Harold Gilman was a British Impressionist and a member of the Camden Town Group, sometimes called the English Van Gogh. He grew up at Snargate Rectory, where his father was Rector. Standing next to the church of St Dunstan, the Rectory was built in 1891 and first occupied by Gilman’s father.
Born in 1876, the second of a clergyman’s seven children, he started drawing when he was 15 years old, after a severe hip injury left him bedridden for two years. At the Slade School of Fine Art in London, where he studied between 1897 and 1901, he rubbed shoulders with a golden, glamorous generation, including William Orpen and Augustus John. He lived at Snargate Rectory till his thirties, when he brought his bride Grace to live there, for the first two years of their marriage, 1902-04.

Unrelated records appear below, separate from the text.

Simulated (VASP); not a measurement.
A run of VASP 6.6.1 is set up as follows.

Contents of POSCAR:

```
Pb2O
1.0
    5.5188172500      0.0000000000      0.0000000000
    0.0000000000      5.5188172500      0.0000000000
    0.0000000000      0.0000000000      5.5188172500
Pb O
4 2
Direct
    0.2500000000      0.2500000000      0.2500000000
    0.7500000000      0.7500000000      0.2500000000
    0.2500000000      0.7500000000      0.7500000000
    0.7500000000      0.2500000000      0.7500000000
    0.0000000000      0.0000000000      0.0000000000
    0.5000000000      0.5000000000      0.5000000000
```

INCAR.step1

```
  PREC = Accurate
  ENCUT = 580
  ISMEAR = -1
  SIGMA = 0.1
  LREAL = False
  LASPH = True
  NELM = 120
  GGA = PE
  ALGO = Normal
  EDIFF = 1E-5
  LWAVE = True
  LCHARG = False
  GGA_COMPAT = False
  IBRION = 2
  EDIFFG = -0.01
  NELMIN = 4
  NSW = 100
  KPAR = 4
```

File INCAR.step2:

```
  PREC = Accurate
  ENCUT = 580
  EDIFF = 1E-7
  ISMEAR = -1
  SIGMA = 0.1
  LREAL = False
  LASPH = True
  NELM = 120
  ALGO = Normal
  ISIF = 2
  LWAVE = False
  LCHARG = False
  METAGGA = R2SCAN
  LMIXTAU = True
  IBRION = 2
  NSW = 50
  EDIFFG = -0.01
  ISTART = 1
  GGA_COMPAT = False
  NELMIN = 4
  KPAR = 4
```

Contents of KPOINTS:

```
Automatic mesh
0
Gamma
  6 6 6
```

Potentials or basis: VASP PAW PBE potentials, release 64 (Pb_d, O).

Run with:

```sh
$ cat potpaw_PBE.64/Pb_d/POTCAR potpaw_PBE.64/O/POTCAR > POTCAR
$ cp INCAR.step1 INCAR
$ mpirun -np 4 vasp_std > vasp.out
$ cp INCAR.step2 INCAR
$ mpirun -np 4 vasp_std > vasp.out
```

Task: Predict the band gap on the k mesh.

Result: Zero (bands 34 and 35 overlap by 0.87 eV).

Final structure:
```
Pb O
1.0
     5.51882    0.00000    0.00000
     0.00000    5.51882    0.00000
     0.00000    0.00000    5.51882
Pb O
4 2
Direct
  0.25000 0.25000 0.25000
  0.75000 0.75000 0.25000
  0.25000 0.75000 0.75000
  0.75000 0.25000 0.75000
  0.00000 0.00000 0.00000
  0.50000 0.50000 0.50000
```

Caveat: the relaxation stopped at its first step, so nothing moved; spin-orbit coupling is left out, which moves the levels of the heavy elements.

Gilman attended Tonbridge School at which he badly injured his hip in 1891, leaving him incapacitated for nearly three years, during which time he discovered his love of art.
In 1896 he enrolled at Hastings School of Art in Sussex, and from 1897 to 1901 he attended the Slade School of Fine Art between 1897 and 1901, where his contemporaries included Spencer Gore, Wyndham Lewis, Augustus John, and the famous tutor Henry Tonks.
His father continued to live in Snargate until his death in 1917. Harold Gilman only lived two years longer, dying in 1919 as one of the numerous victims of the so-called Spanish Influenza outbreak at the end of the First World War.
He was one of the most gifted English painters of his generation and one of the most distinctive in his reaction to Post-Impressionism. Despite dying at the age of forty-three in 1919, his strong-minded and ardent personality, as revealingly displayed in Walter Sickert’s portrait of c.1912, meant that he made a lasting impact on the British art world at the beginning of the twentieth century. An impressive series of portraits from 1913 revealed Gilman's degree of physiological insight and sympathy, particularly with the denizens of working-class London, portrayed with a clear-eyed lack of sentimentality.
Gilman became one of the leading exponents of post-impressionism in Britain, known for his use of thick impasto and gaudy, risqué colours – hot pinks and vermilion, alongside garish greens. “Edwardian painting in Britain,” says Rawlin, “is often rather tasteful and polite. But there’s something raw and quite un-British about Gilman’s vivid paintings.”
Gilman was a fellow member with John Nash of the short-lived Cumberland Market Group, an artistic group formed in the earl 20th century.
Gilman died in London in February 1919, of the Spanish flu.